13-08-2013, 10:20 PM
Albert Doyle Wrote:Lauren Johnson Wrote:Tony said that if that happened, it would require the instantaneous disappearance of five floors to allow enough momentum to begin the cascading collapse.
I already explained Tony did not say that. If you read what he said, he said it would take the specific weight of 5 floors of the North Tower to break the threshold of static resistance below in the main structure. He even gave that specific weight.
When I explained that 12 floors fell, meaning a weight well above what he described was involved, Tony never gave a straight answer.
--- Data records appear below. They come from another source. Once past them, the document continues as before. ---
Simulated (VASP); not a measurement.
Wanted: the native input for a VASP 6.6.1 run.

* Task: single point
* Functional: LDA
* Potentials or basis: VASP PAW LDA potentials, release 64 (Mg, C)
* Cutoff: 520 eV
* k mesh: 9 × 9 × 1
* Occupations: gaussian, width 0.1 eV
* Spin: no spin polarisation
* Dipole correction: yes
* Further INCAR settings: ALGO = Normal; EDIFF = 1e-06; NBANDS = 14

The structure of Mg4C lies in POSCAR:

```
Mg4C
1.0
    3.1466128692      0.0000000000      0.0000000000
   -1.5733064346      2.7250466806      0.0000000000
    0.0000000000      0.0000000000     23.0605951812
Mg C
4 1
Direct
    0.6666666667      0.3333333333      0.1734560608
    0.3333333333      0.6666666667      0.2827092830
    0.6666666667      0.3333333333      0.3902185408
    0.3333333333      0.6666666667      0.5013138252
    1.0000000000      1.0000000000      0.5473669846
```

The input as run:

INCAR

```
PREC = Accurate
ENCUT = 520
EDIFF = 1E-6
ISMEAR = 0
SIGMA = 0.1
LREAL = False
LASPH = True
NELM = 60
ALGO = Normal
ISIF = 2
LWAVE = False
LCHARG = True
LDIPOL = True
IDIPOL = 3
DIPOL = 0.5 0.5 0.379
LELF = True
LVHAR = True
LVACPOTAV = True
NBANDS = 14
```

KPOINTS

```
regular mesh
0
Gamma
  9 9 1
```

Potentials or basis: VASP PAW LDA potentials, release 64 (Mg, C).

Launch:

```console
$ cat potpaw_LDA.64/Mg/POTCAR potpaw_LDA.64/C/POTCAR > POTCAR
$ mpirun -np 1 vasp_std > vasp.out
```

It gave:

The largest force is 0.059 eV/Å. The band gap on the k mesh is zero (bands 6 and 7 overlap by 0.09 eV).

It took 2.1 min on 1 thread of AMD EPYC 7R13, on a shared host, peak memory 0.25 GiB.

I said to cause a self-propagating collapse of the floors (meaning the floor slabs outside of the core as implied by ROOSD) would require at least five floors to fall on one floor before it could be self-sustaining. That can't happen in the beginning of the collapse and you can't dump the entire 12 story upper section on the floor slab as there are columns in the way in a natural collapse. Getting those five floor slabs would require the collapse of at least five stories of columns. Now there is a problem as the columns should have provided significant resistance. They did not and it appears they weren't even involved in resisting the collapse. Why not?
Of course, some like to say the columns would have missed each other. However, the upper section would not just shift over without an enormous lateral load on it. There is no lateral load on it as gravity is a vertical load, and the small tilt provides very little lateral load component.